Next year, we are releasing a curriculum for seventh-grade students. Even though we need to educate lawmakers, farmers, and everyone, it is important to start with our children and build a generation that understands we are all connected. To implement this curriculum, we are working with a couple of national partners with gardening programs.

What social and political impact do you hope that Kiss the Ground: The Documentary, a feature-length film to be released 2017, will have? If we look at Leo DiCaprio’s new movie that came out, Before the Flood, he’s targeting the question “Do we believe climate change or not?”. He stresses that we need to reduce our emissions and swap to renewable sources. We believe that this transition is imperative, but once we stop emitting and switch over to renewables, we will still have too much carbon in the atmosphere.

Kiss the Ground is hoping to add to a global conversation focused on, “What do we do with all that carbon?” and “How do we restore land at the same time as drawing carbon out of the atmosphere?”. In other words, we hope to have the second half of the climate change discussion and build massive awareness about soil carbon sequestration.

Regarding policy advocacy, does Kiss the Ground utilize grassroots movements or lobby decision makers in government? At this point, we have not done a lot of lobbying work, but we have gotten very familiar with what is going on in California. We did help write some of the healthy soil language in Los Angeles’s compositing redistricting. Also, we leveraged The Soil Story video and helped get 22,000 signatures for the Healthy Soils Act in California through an online campaign.

 That petition was one of many things that helped the legislature divert funds from the greenhouse gas reduction fund to farmers building soil carbon. For the first time in the country, California’s government is paying for farmers to farm in a regenerative way and take care of their land. We have seen the government of Australia and France doing it. And then we have this whole international emergence with the 4 per 1000 initiative. Healthy soil removes atmospheric carbon, stores additional water, grows more nutritious food, and increases biodiversity.

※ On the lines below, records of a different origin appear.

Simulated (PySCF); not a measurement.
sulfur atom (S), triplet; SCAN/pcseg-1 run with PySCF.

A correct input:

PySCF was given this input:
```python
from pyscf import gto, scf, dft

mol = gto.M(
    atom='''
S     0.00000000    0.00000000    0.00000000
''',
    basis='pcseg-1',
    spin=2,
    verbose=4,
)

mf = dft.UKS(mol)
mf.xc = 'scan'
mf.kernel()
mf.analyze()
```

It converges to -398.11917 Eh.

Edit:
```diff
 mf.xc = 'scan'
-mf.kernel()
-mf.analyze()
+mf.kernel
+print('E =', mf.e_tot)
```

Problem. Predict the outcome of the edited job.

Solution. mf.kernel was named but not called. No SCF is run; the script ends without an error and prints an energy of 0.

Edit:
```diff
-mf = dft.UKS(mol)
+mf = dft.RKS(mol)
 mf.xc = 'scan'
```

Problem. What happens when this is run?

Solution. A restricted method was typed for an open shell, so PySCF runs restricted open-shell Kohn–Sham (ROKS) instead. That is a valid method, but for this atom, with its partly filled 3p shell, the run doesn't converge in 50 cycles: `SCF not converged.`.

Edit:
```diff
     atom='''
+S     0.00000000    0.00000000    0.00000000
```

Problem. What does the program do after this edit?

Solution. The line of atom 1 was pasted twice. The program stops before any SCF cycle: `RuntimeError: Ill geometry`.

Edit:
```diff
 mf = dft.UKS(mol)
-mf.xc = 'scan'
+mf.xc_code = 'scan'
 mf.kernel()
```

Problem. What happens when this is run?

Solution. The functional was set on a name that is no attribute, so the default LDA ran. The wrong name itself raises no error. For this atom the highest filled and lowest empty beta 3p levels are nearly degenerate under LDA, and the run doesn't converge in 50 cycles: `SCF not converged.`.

The beautiful thing about healthy soil is that it does not matter if you care about climate change, or if you care about the drought, or if you just care about healthy food, or if you want to see more biodiversity, restoring soil hits all of those targets. Almost everyone has some self-interest or desire for soil to be restored.

What is one other way you are contributing to building a better food system? I would love to touch on our mission. We started with this mission: “to inspire and advocate for the restoration of healthy soil worldwide.” That statement allowed us to understand why we do this work. Our new mission statement is, “We can do this!” because we have the science, the technology, and the farmers who are farming in incredible ways, but there is something missing. It is the feeling that we can together recreate the food system.

 Therefore, everything that Kiss the Ground does has an underlying message of a hopeful future, a future where we can all come together and cooperate to create the food system that we want. Whether it is teaching people about soil carbon sequestration through social media posts, viewing the upcoming documentary, or working with homeless youth in their community garden, we are working toward a future where humanity can come together to create a better food system and balance the climate.

Ultimately, when we look at food system issues and climate change, a lot of them boil down to being disconnected.
 We are disconnected from how our actions affect farmland. How what we purchase has an impact on a factory, how it affects shipping. How our actions influence the world as one organism. If we were to all get to the thinking that humans are part of nature, not separate from it, then we would have a very, very different world. Kiss the Ground’s vision is that people are reverent of our interconnectedness with nature.